Path: blob/master/_slides/SRTFiles/05_batch_jobs_script.md
696 views
---
---
The batch job system in CSC's HPC environment {.title}
:::info (speech) This lecture is about batch jobs and how to submit them in CSC supercomputers. :::
What is a batch job? 1/2
On a laptop we are used to start a program (job) by clicking on an icon and the job starts instantly
If we start many jobs at the same time we occasionally run into problems like running out of memory etc.
In an HPC environment the computer is shared among hundreds of other users who all have different resource needs
HPC batch jobs include an estimate (requirement) on how much resources they are expected to use
:::info (speech) On a laptop when you run something, you double click an icon, and the program starts to run. Modern computers can run multiple tasks at the same time – but with too many simultaneus tasks, you start to run out of memory or CPU power, which slows down the computer. In the HPC environment really many people are using that same computer, and they all need different amounts of resources. It is not possible to let everyone start their programs and run them in real time. A batch job tells the batch job scheduler the resource requirements: how much resources should be available for that particular job. :::
What is a batch job? 2/2
A batch job consists of two parts: A resource request and the actual computing step
A job is not started directly, but is sent into a queue
Depending on the requested resources and load, the job may need to wait to get started
At CSC (and HPC systems in general) all heavy computing must be done via batch jobs (see Usage policy)

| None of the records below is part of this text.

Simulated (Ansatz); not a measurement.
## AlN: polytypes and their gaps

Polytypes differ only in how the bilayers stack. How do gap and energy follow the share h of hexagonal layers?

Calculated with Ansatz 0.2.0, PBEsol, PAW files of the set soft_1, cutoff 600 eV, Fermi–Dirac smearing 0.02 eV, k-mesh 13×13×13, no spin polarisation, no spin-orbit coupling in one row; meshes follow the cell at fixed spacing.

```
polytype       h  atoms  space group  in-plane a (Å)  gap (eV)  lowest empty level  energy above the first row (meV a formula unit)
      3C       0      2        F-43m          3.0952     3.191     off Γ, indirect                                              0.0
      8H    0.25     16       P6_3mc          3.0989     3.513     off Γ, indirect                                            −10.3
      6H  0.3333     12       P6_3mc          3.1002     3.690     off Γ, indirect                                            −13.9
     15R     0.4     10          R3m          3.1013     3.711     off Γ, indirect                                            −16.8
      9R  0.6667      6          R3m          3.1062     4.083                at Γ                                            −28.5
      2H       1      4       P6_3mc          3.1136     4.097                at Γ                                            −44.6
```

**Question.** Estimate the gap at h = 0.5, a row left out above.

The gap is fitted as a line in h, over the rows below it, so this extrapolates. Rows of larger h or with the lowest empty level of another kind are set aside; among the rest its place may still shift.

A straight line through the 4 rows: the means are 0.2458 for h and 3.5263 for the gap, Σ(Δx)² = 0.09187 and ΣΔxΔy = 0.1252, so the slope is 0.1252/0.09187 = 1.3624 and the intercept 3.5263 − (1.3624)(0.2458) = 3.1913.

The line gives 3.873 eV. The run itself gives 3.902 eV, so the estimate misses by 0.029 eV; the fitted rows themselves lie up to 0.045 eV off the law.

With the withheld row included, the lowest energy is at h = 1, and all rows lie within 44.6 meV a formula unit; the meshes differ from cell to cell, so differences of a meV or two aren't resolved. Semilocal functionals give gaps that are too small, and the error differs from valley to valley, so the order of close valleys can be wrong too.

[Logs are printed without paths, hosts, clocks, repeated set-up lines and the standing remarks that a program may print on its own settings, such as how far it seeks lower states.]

:::info (speech) In addition to the resource request, a batch job includes some script, that does the actual computing. To ensure that there's sufficient computing power available for all users, the batch jobs are sent to a queue. Depending on what kind of resources you requested, and the current load on the system, the job may need to queue for some time before it starts. On HPC systems all heavy computing needs to be done by a batch job, so that they get executed on the compute nodes. :::
Switch to # Docs: Usage policy
:::info (speech) The usage policy in docs.csc.fi says that the login nodes are not meant for long or heavy processes. Instead the login nodes are used for compiling, managing batch jobs, moving data, light pre- and postprocessing. :::
What is a batch job system?
A resource management system that keeps track of all batch jobs that use, or would like to use the computing resources
Aims to share the resources in an efficient and fair way
Optimizes resource usage by filling the compute node with most suitable jobs
:::info (speech) A batch job system handles the batch jobs submitted to the supercomputer. It keeps track on what resources exist, which requests have been made, when to allocate resources, and how to run those jobs with the given resources. The aim is to use the resources as efficiently as possible, but also share them in a fair way. For example, when a job needs a lot of memory, then it is allocated to a node where this memory is available. Then if an other job does not need that much memory, it gets allocated so that the more demanding jobs can run with enough resources. :::
Queueing and fair share of resources
A job is queued and starts when the requested resources become available
The order in which the queued jobs start depends on their priority and available resources
At CSC the priority is configured to use "fair share"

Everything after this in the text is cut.